Out at Open Democracy, another kind of veteran, not a singer but 'a respected scholar-activist' recounts 'some of his personal encounters... with the tentacles of the republic of fear'. Fred Halliday:
The Ba'ath party had not just borrowed rituals from Europe's totalitarian regimes; it used their techniques of violence, fear, and the corruption of language. In April 1980, a filmed party meeting showed Saddam singling out inner-party rivals who were dragged from the room, then executed after show trials. He had learnt the most basic lesson of all dictatorships: that [it] is one thing to kill the guilty, but what really works is to kill the innocent. Saddam and his cronies attended these executions; members of the Ba'ath party, including students in Britain, were summoned to the London embassy to view a video of the occasion.Fred also has a more personal complaint:I have visited some unsavoury regimes – from Ayatollah Khomeini's Iran (where I saw 100,000 people march by shouting "Death to Liberalism" and realised that, among others, they meant me) to Ethiopia's Red Terror; but never have I sensed such fear as in Iraq. One could cut it with a knife. A professor said to me, resignedly: "When I open the paper in the morning I do not know if I have been appointed ambassador to the UN or condemned to death. In either case I would not know why".
.....
In September 1980, Saddam launched the Iran-Iraq war by invading Iran. It lasted for eight years and cost an estimated one million lives. This was by far the most destructive war in the modern Middle East (in the five Arab-Israeli wars, plus Israeli incursions into Lebanon and two Palestinian intifada, the total deaths are estimated at 70-80,000); and the second longest inter-state war of the 20th century, only two months short of the 1937-1945 Sino-Japanese conflict.

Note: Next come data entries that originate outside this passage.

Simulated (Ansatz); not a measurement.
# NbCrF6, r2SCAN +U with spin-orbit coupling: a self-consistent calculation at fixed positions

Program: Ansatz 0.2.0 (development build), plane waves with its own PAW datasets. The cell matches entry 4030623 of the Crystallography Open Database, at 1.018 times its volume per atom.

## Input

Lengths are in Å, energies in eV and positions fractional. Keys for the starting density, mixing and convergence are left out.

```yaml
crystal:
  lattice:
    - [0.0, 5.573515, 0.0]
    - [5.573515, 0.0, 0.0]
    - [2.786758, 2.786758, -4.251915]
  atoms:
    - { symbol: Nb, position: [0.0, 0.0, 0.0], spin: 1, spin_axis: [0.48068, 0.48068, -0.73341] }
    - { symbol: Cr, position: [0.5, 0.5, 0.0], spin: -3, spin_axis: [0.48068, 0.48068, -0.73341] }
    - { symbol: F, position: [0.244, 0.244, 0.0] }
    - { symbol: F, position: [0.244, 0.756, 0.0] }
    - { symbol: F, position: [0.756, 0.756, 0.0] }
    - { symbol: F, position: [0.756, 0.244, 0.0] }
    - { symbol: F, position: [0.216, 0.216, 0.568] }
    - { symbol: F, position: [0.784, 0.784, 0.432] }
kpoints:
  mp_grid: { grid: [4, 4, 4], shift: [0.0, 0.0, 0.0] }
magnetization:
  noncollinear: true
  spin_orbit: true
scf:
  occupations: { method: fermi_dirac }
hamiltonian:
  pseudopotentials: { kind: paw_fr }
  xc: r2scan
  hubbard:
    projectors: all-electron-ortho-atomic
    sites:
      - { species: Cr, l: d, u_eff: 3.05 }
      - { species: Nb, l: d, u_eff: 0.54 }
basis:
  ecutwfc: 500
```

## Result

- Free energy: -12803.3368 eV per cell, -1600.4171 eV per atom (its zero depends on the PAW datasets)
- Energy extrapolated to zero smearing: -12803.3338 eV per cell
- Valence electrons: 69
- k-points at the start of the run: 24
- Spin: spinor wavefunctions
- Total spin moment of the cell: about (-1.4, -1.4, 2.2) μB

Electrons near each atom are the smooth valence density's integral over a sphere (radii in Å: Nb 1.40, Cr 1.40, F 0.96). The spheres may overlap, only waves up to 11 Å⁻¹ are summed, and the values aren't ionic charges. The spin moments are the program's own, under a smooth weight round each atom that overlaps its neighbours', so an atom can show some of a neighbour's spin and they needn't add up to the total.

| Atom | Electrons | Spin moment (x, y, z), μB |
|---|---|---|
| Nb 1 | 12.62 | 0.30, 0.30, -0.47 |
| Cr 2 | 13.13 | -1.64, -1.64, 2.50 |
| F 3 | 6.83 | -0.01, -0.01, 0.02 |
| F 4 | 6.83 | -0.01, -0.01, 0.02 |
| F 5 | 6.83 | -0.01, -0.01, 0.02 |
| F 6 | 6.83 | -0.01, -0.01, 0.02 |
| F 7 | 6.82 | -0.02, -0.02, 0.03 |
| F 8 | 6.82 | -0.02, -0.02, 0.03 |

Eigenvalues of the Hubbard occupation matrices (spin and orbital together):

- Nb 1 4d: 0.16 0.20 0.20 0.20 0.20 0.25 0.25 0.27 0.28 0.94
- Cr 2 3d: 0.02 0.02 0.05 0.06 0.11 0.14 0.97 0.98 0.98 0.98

Leaving Baghdad at the end of that 1980 visit presented a problem. At every meeting I attended, the Iraqi host would give me a two-volume set of Saddam's speeches. It was too risky to do what one normally does and chuck them into the waste-paper basket. So I carried six pairs, twelve books, in my suitcase – intending to find them a suitable home in London university libraries… Arriving in the early morning at Heathrow airport, somewhat befuddled by the flight, I foolishly lent far over the luggage carousel to grab my bag. The disc slipped, the pain of this encounter with Ba'athism ran up my spine, and for a month I was flat on my back.(Via Ivan's Weblog.)This, too, must be counted among Saddam's crimes.